Monday, Sep. 04, 1978

The Rise of Rukeyser, Inc.

For Louis Rukeyser, then economic correspondent for ABC, it was just another bit of moonlighting. The job: hosting an experimental program produced by the Maryland Center for Public Broadcasting. The time: 1970. The result: Wall Street Week, the wise, witty half-hour review of business and finance that has defied all laws of gravity that usually apply to the tube and become one of public TV's top shows, drawing 5 million viewers every Friday evening. WSW has done more than make its natty 6-ft. 2-in. star the most popular figure on PBS since Sesame Street's Big Bird. It has also enabled him to parlay his blend of authority and irreverence into a one-man miniconglom-erate that has both a name (Rukeyser Enterprises, Inc.) and an income that may exceed $300,000 this year.

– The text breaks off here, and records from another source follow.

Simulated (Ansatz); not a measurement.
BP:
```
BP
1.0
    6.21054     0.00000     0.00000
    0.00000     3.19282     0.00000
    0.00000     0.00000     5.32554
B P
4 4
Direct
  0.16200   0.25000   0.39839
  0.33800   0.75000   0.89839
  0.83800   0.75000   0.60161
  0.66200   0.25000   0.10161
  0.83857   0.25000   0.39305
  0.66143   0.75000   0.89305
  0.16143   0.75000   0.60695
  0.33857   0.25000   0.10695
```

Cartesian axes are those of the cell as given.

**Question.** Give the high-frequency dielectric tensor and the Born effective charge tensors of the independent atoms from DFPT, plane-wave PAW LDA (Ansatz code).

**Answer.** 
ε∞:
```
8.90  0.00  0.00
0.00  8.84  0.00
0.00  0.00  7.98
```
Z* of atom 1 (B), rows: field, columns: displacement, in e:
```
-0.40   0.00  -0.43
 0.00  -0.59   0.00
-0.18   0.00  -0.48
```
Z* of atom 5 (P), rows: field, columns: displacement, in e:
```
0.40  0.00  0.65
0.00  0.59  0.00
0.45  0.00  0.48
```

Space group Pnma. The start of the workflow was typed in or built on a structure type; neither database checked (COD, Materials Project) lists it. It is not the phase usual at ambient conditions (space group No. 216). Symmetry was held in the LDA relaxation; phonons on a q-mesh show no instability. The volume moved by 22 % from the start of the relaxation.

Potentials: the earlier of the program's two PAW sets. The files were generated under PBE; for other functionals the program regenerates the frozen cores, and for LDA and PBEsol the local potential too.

Not bad for a journalist in a medium where economic news is usually relegated to some place between the weather forecast and the cough syrup ads. Wearing one of his Rukeyser Enterprises hats, the WSW moderator is a hot item on the lecture circuit, where he gives about 100 speeches a year, com mands a top fee (at least $4,000 per appearance) and is booked through next May. He also turns out a thrice-weekly column on politics and economics that appears in 170 newspapers, has written one bestseller (How to Make Money in Wall Street) and is preparing another book on economic policymaking.

The core of Rukeyser's ventures remains Wall Street Week. Part of its appeal is that it creates a kind of party atmosphere in which viewers seem to eavesdrop on what investment professionals say to each other in private. The set resembles an upper-middle-class living room. Rukeyser begins with a five-minute summary of the week in business. He then opens a discussion with three analysts of the latest trends in the market and the financial world. Finally, the main guest--usually a member of the Administration or the business establishment--is brought in for a freewheeling Q and A on subjects that can range from stocks to the gold market and prospects for inflation and energy.

Jargon is forbidden. More than once Rukeyser has smilingly asked a guest,

"Would you please go over that again--this time in English?" The show's preoccupation is money and how to make it. As Rukeyser told TIME Washington Correspondent George Taber, "Talk exclusively about economics, and people are bored to death. But talk to them about money, and watch their eyes light up."

Onscreen, Rukeyser has a rakish air that appeals especially to women. One Florida newspaper described him as "looking as if he just rolled out of a haystack having administered investment advice to a lady client." His puckish commentaries on the ups and downs of Wall

Street or the latest Government goof are laced with vinegar and lightened with pixie dust. "I follow the Mencken rule of never saying anything good about a sitting President," he laughs. His standard advice to worriers: "It's just your money, not your life." Rukeyser is addicted to puns and one-liners (sample: "One more week like this and we'll have to call this program Wall Street Wake").

Critics quibble that some of the show's regular analysts and guests display an almost Panglossian optimism about Wall Street and most stocks they discuss. Though Rukeyser emphasizes that the show does not recommend any stock, the mere mention of a company can set brokers' phones ringing. In one case, an issue listed on the New York Stock Exchange called Nucor was mentioned. A similarly named company, Newcor, was on the American Stock Exchange. Shares of both jumped a couple of points early in the next trading day.

Rukeyser, 45, was to the manna born.

His father Merryle was a leading economic columnist for the Hearst papers; one brother, Bill, is managing editor of MONEY magazine; another, Merryle Jr., is an executive vice president at NBC; and a cousin, Muriel, is the famed poet. Lou started in journalism with the Baltimore Sun, reported from Britain and Asia, then joined ABC in Paris. He was its national economic commentator until he quit five years ago to work at WSW.

An admitted sybarite--he says his proudest boast is that he had eaten in all of France's three-star restaurants before he was 30--Rukeyser indulges his fondness for numbers in occasional bouts of blackjack and other forms of gambling. His growing celebrity surprises him, as does the eagerness of fans he meets at airports or in restaurants to offer him market tips. Says he: "There seem to be thousands of people out there trying to make me rich." With all that Lou Rukeyser has going for him, they could save themselves the trouble.